Monday, January 30, 2006

A Drive to Sacramento

I drove to Sacramento to support Clean Money election reform. But that's not the story I want to tell right now.

Riding with me was a man who's been going blind with a hereditary condition since he was six. As a kid, he failed to register the fact that he was supposed to lead a limited life, and went running headlong on country trails with his friends, occasionally slamming into tree branches or later--to his surprise--an actual mature tree. As an adult, he played the game well enough to get a driver's license, and when night blindness crept up on him he would pull over and sleep in his car. He rode a bicycle all over America, and went snow camping solo so he could snow-shoe into the back country.

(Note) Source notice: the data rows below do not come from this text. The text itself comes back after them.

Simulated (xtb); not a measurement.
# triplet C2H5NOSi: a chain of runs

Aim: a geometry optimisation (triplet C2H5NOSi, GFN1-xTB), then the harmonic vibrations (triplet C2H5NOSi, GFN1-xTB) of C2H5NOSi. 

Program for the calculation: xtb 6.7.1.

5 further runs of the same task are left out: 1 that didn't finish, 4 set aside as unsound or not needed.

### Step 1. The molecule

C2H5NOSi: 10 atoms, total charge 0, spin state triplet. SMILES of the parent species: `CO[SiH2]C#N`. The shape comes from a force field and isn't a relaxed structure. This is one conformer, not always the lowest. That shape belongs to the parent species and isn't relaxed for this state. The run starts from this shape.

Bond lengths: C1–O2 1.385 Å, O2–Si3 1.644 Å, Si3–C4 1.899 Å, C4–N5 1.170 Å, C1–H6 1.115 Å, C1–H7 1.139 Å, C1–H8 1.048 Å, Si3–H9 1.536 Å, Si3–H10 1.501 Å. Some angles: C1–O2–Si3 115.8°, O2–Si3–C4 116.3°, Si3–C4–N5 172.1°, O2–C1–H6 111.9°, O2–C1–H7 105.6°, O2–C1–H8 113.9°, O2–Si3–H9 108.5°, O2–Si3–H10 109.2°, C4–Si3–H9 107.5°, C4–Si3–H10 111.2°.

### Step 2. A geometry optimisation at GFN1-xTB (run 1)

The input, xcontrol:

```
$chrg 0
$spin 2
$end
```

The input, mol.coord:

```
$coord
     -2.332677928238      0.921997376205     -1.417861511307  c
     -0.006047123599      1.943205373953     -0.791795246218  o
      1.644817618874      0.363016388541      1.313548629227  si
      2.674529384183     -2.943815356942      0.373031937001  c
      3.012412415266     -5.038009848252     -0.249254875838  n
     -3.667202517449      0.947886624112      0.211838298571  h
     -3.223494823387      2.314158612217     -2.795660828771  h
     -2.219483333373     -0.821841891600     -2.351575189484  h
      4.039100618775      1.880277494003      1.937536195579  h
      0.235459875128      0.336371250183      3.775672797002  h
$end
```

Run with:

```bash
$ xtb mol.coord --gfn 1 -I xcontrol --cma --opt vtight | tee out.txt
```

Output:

"There is nothing," he said, "like being in your tent during a blizzard. It's tremendously exciting." Gabe did whitewater kayaking until he slammed into enough objects that he knew it was time to quit. He backpacked all over the Sierra both alone and with his ladylove, and developed a sense of the trail that serves him even today.

Gabe learned early on (he was six when he knew he would eventually go blind) that the only way to avoid becoming helplessly dependent was to charge through life without fear. His headlong approach has resulted in many lacerations, a broken nose, a split scalp, and a somersault over a high sierra boulder and subsequent tumble down a mountainside.

He worked as an auto mechanic and electrician and was so good that supervisors looked the other way when he needed to get help distinguishing the colors of different wires.

Along the way he made bad marriages, got drunk a lot and then got sober for good.

Gabe no longer drives or kayaks. He still strides around his town, preferring to walk late at night whenkthe streets are deserted, so he can walk down the middle of the street.

Doesn't he get disoriented?

"There's a seam in the middle of most streets. Besides, most streets are slightly higher in the middle than on the sides." The sidewalks, he said, are full of obstacles: garbage cans, mailboxes, lampposts, cars. Inevitably, walking the sidewalk, you run into things.

He still runs into things a lot.

His days are filled with political activism--he's passionate about electoral reform--and caring for his grandson Cody.

"I didn't really want grandchildren," he said. And then fell in love with Cody.

Cody's mother is out of the picture and Cody's dad has to work. So Gabe took up the role of caring for him, educating him and turning him into "one of life's winners." Cody is five years old.